Generally speaking, undue influence refers to the substitution of desires and wishes of a testator for those of the will’s beneficiary. In other words, someone is influencing the person making the will to give them something they otherwise wouldn’t receive. Typically, this is a close relatives, friend or healthcare provider that manipulates or defrauds and elderly or ailing person by declaring them the beneficiary of certain properties or assets through their will.

While all cases involving undue influence are different, some factors considered typically include:

  1. The decedent's poor physical condition;
  1. The decedent's poor mental condition;
  1. The decedent’s intelligence;
  1. A change in distribution from a prior will;
  1. Involvement of the influencer with the decedent in drafting or executing the will.

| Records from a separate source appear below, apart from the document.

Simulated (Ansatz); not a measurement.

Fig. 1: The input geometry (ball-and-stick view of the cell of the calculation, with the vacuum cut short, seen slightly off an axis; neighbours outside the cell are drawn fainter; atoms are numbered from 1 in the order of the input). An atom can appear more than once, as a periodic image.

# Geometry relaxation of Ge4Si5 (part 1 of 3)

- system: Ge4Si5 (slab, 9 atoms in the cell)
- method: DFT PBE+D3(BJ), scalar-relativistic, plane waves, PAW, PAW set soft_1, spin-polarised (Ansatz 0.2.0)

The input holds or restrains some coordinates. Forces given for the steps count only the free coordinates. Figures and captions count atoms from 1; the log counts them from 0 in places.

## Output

When Can You File A Will Contest?

If you are considering contesting a will, you must act promptly to protect your claim. Generally, a will contest in Iowa must be filed the latter of 1. four months after publication of the second notice in a local newspaper or 2. one month after mailing notice to the party.  

What To Expect From The Will Contest Suit?

Within that time period, you must file a complaint with the probate court. From there, the executor will be notified and they will have an opportunity to defend the will in question at trial. Following the trial, the probate judge will issue a verdict regarding the will.  

If the will is found to be valid, the assets will be distributed in accordance with the will. If all or part of the will is found to be invalid, the portion ruled invalid will be distributed either in accordance with a prior will that wasn’t influenced or will be distributed via intestate succession.  

Tortious Interference With Inheritance In Iowa

Since 1978, Iowa has recognized a claim called “tortious interference with inheritance.” This claim arises in situations where someone believes they were unlawfully cut out of an inheritance they had expected. If you can prove that someone illegally interfered with the expected inheritance, you can recover compensatory and punitive damages. This claim is in addition to the will contest.  

Intentional interference with inheritance claims must meet the following elements to be successful:

  1. The plaintiff had an expectancy with which the defendant interfered;
  1. The interference was tortious;
  1. Reasonable certainty exists that, but for the defendant’s tortious interference, the expectancy would have been fulfilled; and
  1. There are damages.  

The first element can be difficult to prove. If there is an earlier will or trust that shows that the plaintiff was to benefit, that can be used as evidence. Additionally, draft wills/trusts, notes, emails, letters or phone calls where the decedent indicates that they intend the plaintiff to benefit from their will or trust can also be used as evidence to establish this element.

The second element, tortious interference, addresses the defendant’s state of mind. The plaintiff must do more than show the defendant interfered with their inheritance. They must also show that the interference by the defendant was wrong in some way. This often comes in the form of duress, fraud, defamation, abusing fiduciary duty, forgery, suppression or alteration. If the defendant has done any of this, the element is met.  

The final issue to address is damages, specifically compensatory damages. This is typically the value of the property that the plaintiff would have received if it wasn’t for the defendant’s actions. In addition to this, emotional distress damages are recoverable and even punitive damages in certain circumstances. If the plaintiff had previously challenged the will or trust in court and then it’s proven that the defendant interfered with the will or trust, the plaintiff can also recover their attorney fees from that prior court proceeding.  

Generally, a person who wants to make this claim must first challenge the will or trust through the traditional probate proceedings unless they are unavailable. Some courts have suggested that the claim isn’t available at all if methods exist to contest the will or trust in probate court. In these circumstances, some courts hold that probate court is the person’s only remedy, whether they are successful in probate court or not.  

Updates To Bringing Tortious Interference With Inheritance Claims

Following the June 2020 ruling, the Iowa Supreme Court reversed the 40+ year precedent, ruling that you must bring a claim for tortious interference during the will contest period and join with the undue influence claim. This places a serious time constraint on plaintiffs to determine what the will provides, determine if there was wrong-doing, retain legal counsel, and have counsel to an investigation to determine if a legal claim should be brought.  

There are a couple exceptions to this. First, if the claim is brought from some sort of wrongful action. If someone was forced to change the beneficiary of an insurance policy, and it was discovered after the fact, a case could still get brought as it is separate from the will contest claims.  

While Iowa has made efforts to limit the ability to make these claims, they never the less should be considered in instances where you believe someone has interfered in a will. However, in order to bring a claim you must act quickly, within weeks, to prevent losing your ability to make a claim.